Therefore, we cannot rely on these counseling services alone. Rather, we must take an active stance. Fortunately, the recent policy to aggressively seek out those in need was an admirable, albeit late, step by the University: A brief and simple reminder from a resident adviser or faculty will make all the difference. And I can only hope that we, the students, will also follow suit by adopting warmer and more open demeanors through the rest of our days here at Cornell. However, depression will have a constant presence on campus and our combined efforts are not only for the short-term.
Finally, we must resist the temptation to become desensitized by these tragedies. It has become common practice to gloss over the proverbial elephant in the room when a suicide occurs. We are quick to write on Facebook walls and call friends and family members. And though our consoling words are naturally sympathetic reactions to these tragedies, they suggest that we perceive suicide as a normal response to our problems — a last resort that we will grudgingly accept after the act is complete.
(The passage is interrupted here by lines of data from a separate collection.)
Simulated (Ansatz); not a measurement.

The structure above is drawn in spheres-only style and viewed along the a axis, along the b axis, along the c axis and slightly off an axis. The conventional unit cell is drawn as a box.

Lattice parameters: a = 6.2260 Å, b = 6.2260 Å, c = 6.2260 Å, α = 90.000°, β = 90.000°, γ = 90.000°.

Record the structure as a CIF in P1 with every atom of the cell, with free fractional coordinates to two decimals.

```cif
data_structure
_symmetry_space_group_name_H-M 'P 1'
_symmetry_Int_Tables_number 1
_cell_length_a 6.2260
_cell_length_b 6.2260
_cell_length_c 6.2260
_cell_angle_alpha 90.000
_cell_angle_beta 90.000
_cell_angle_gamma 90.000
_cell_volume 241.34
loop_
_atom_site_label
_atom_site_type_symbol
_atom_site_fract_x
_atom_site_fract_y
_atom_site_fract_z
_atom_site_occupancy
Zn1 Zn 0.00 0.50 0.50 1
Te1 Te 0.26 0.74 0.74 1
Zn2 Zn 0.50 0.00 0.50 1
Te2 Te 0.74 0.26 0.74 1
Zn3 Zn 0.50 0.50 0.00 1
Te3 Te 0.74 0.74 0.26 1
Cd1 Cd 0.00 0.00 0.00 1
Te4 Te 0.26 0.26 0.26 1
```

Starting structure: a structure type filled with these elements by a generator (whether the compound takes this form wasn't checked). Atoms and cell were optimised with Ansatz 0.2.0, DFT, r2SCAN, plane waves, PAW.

However, we all know that this implication is far from the truth, that we will never accept suicide as a solution. In fact, students should never even consider it as a response. We must cultivate a campus where suicide has absolutely zero presence. Though it is comforting to reminisce on extinguished relationships, remember the their special traits and revisit fond memories, we have to confront the amorality and indecency of the acts as well.
The tragedies in these past weeks have cruelly forced us to reflect upon our mental health policies. But more importantly, it has reminded us that, during our time here at Cornell, we are one another’s most important support system and it is time we assume our responsibilities.